Posted by Staff on October 8, 2020 in News, Indigenous Blacks & Mi'kmaq Initative, Alumni & Friends
Jalana Lewis, Dal's director of African Nova Scotian community engagement. (Sorren Isler photo)
Jalana Lewis, Dal's director of African Nova Scotian community engagement. (Sorren Isler photo)

Schulich Law alum Jalana Lewis (JD ’13) is thrilled to be Dal’s first director of African Nova Scotian community engagement, a role she began in September.

“I knew I would return home to Halifax permanently one day and I couldn’t be more excited to take on a role that involves building stronger connections between the province’s African Nova Scotian community and Dal,” says Lewis.

The inaugural role grew out of an early recommendation arising from the work of Dal’s African Nova Scotian Strategy Working Group and supported by its Advisory Council. Both are made up of leaders from the African Nova Scotian community working in various roles on campus and throughout the province.

As director, Lewis will play an institutional leadership role in the implementation of the African Nova Scotian Strategy on campus. She will support the access and success of African Nova Scotian students, staff and faculty at Dalhousie while helping to build stronger relationships between the university and community.

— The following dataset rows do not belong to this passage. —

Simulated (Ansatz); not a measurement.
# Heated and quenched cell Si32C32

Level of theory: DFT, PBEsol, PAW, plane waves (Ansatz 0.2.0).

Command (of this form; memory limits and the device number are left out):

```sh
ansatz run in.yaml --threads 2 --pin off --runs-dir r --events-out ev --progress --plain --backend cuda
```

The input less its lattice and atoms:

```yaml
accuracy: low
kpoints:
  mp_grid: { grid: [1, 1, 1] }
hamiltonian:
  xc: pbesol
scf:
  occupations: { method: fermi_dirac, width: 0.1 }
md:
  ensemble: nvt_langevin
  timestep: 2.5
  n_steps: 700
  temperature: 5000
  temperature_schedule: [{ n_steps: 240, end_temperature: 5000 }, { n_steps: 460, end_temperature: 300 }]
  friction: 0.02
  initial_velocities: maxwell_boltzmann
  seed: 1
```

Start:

“On behalf of Dalhousie’s African Nova Scotian Strategy, we’re proud that our Working Group and Advisory Council are established, and we warmly welcome Jalana, who thinks critically, engages thoughtfully, and is deeply connected to her African Nova Scotian people, says Michelle Williams, Provost Fellow in the Schulich School of Law and Chair of Dal’s African Nova Scotian Strategy. “We look forward to collaborating with her to deepen understanding of African Nova Scotians as a distinct people as recognized in Dalhousie’s Proclamation of the UN Decade for People of African Descent.”  

African Nova Scotians are a distinct people and their history dates to the early 1600s and includes the Black Loyalists (1780s), the Jamaican Maroons (1796) and the Black Refugees (1813–1816). Today, there are approximately 22,000 African Nova Scotians living in the province. They represent 2.4 per cent of the total Nova Scotia population and 37.3 per cent of the racially visible population in Nova Scotia.

A journey back to Dal

Lewis is a Dalhousie alum, but her path to the university was anything but direct.

“In high school, when it came time to choose universities to apply to, I wasn’t sure that Dalhousie was a place for me as a young African Nova Scotian woman and didn’t apply to the school.” Fast forward six years later and active recruitment efforts through Dal’s Indigenous Blacks & Mi’kmaq Initiative led to her joining the Schulich School of Law in 2010.

“It is through resourced initiatives, dedicated faculty and staff that I came to feel I too belonged at one of Canada’s oldest universities,” she says. “My time on campus as a law student was full of eye-opening academic and extra-curricular experiences. I want to make sure that those same opportunities are afforded to more African Nova Scotians looking to pursue higher education in the province”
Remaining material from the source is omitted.